Gamma ray bursts are huge explosions of light and are the brightest events ever observed in the universe, but until now we haven’t had much of an idea of what exactly causes them. A team of researchers has now been able to create Gamma ray bursts in the laboratory, opening up our knowledge of these luminous events.
Gamma Ray Bursts
Despite often being far away, some of these Gamma ray bursts are so bright that we can see them here on earth without any magnification equipment – such as the burst GRB 080319B that was discovered by a NASA mission back in March of 2008. Until now, however, we haven’t had much of an understanding of why these events were occurring. The research, published by Gianluca Sarri and others in Physical Review Letters and reported on by The Conversation, documents the process of creating Gamma ray bursts in the laboratory which opens up a new avenue for investigation.

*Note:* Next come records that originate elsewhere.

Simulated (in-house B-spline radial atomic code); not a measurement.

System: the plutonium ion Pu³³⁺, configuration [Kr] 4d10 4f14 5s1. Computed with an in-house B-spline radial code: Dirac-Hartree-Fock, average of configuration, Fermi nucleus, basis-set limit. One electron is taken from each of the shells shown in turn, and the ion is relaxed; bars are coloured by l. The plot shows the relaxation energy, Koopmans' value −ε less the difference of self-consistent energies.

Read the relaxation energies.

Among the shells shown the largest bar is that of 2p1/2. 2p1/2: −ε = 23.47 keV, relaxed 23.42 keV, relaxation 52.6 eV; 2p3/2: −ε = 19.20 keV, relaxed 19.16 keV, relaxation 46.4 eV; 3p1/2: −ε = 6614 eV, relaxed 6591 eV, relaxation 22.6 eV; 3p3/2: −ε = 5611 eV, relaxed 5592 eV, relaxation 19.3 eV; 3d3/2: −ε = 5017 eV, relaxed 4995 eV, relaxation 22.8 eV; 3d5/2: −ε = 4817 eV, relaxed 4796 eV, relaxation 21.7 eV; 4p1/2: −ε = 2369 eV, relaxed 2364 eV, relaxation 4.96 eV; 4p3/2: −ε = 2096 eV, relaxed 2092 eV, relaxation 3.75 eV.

“One idea for the origin of gamma ray bursts is that they are somehow emitted during the emission of jets of particles released by massive astrophysical objects, such as black holes. This makes gamma ray bursts extremely interesting to astrophysicists—their detailed study can unveil some key properties of the black holes they originate from,” said Sarri. “The beams released by the black holes would be mostly composed of electrons and their “antimatter” companions, the positrons….These beams must have strong, self-generated magnetic fields. The rotation of these particles around the fields give off powerful bursts of gamma ray radiation. Or, at least, this is what our theories predict. But we don’t actually know how the fields would be generated.”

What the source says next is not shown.